There's a lot of talk about the ways in which digital communication might help academics talk to each other and find new ways to connect with those outside the academy, too. Much as I find this incredibly exciting, I'd like to speak up for the humble seminar.
I don't mean seminars run as part of taught courses: I mean the departmental seminar, the work-in-progress seminar, the seminar series linked to some cross-institutional research strand - discrete little academic events where a group of people get together to share their scholarship.
Done well, a seminar should be the highlight of any academic's week. It offers a chance to hear from a scholar directly, to enjoy their humour and asides, and the special tone they reserve for particular phrases (or for the names of certain colleagues...). Best of all, it's a chance to ask questions afterwards, and to chat about it with others over a drink, too; a chance for a department to get together and invite friends; a chance to collectively experience something new, and learn from each other in the process; a chance for diverse and exciting conversation, not the dreary reading out of notes.

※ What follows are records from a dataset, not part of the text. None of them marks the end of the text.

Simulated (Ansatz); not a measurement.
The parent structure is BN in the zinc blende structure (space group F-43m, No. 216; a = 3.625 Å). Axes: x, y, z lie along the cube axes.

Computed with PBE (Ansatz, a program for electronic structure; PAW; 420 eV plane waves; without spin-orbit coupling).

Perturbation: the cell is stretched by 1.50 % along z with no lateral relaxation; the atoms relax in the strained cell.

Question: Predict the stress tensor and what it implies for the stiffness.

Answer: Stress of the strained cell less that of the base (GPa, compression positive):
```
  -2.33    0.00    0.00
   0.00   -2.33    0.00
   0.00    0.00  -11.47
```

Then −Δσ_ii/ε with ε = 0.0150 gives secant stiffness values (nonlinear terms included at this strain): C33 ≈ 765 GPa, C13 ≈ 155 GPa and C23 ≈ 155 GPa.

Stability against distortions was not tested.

Sadly, however, they rarely are this good. I think the low point came a year ago when I realised that the guy sitting next to me (a highly educated and expert colleague, I might add) was holding his phone, watching a video of cats playing bagpipes. Others were checking emails, quietly marking essays or playing Sudoku. I was concentrating hard on this badly presented paper, giving it the benefit of the doubt, trying to find something original and coherent in it. Everyone else had switched off. Moreover, jaded by previous experiences, they'd expected to. They had brought along something "to play with", just as they might do for a long train journey. And those are the ones who turned up at all.
That older staff come along to these things for a bit of a snooze and younger ones are bribed with free food are old jokes about academic culture. They aren't funny, though. It's embarrassing. It's wasteful.
Increasingly, academics are going online to get the professional interactions that the seminar used to provide. Why subject yourself to one of those stuffy rooms and bad coffee when you can download that paper you found through an academic social network such as Mendeley, then engage in rich conversations when aggregators such as ResearchBlogging.org help spread your summary of it to the world? Still, I think we gain something from the local physical connections provided by seminars and should maintain them. Moreover, the web should help us revive the seminar, not make it redundant.
Online media give us the chance to make these events more public. Of course, there are times when a seminar should be kept private - for example, "dummy runs" of a conference paper, or events designed to get feedback on work in progress. However, I find it hard to understand why all seminar series don't have a blog, preferably with podcasts, links to a Twitter hashtag, write-ups from students, links to other blogs and space for further discussion - although a simple electronic version of that flyer stuck to the side of the lift would be a good start. It really isn't hard or time-consuming, either.
Importantly, a bit more publicity would help make seminars more inviting and therefore increase the range and number of people who attend. It's the basic tenet of Web 2.0, and one that's easily taken offline: a larger and more diverse set of eyes on something will improve it. I don't just mean other academics: I bet there are graduates, prospective students or local people with some personal or professional connection to the topic who would love to come along but are unsure about what to expect. Their attendance would help the seminar to tick outreach and PR boxes, but it would also draw in new perspectives.
A stronger online presence for seminars means that the discussion around them lasts longer, too. That great question you thought of on the bus on the way home? Put it in a comment thread. Still buzzing about how good the seminar was and want to share it with even more people? Don't just tell your partner you heard a great talk today: post a link to a podcast on Twitter and see who else it inspires.
I don't want to sound naive about the accessibility of such content. Downloading a podcast of a seminar is one thing; understanding it is another. The strength of a seminar is largely that it is specialist. Still, we can be imaginative about what "specialist" means. Why not make seminar content a little more digestible to people other than those you know already? It's a seminar, not a journal article.
At a basic, some might say panoptical, level, knowing that a seminar's content is online might also make us polish it up a bit. Keep to time, enunciate, pause for breath, explain yourself and avoid packing in the ideas too densely. (I know this is hard. I do not pretend to have especially good presentation skills myself.) Online, anyone could be looking. This may seem threatening, but perhaps we need to get used to it and pull our socks up accordingly.
The occasion of a group of people getting together to hear a paper should be an incredibly exciting event, not a chance to sneakily catch up with marking. I'm not saying seminars should become high-profile TED talks (speakers at TED conferences have just 18 minutes to get their ideas across, see www.ted.com). I know many seminars are as good as I could ever want them to be. Still, too many aren't and I think it's wasteful. Digital communication shouldn't mean watching cat videos in a seminar; it should help us make seminars stimulating enough that people don't get bored in the first place.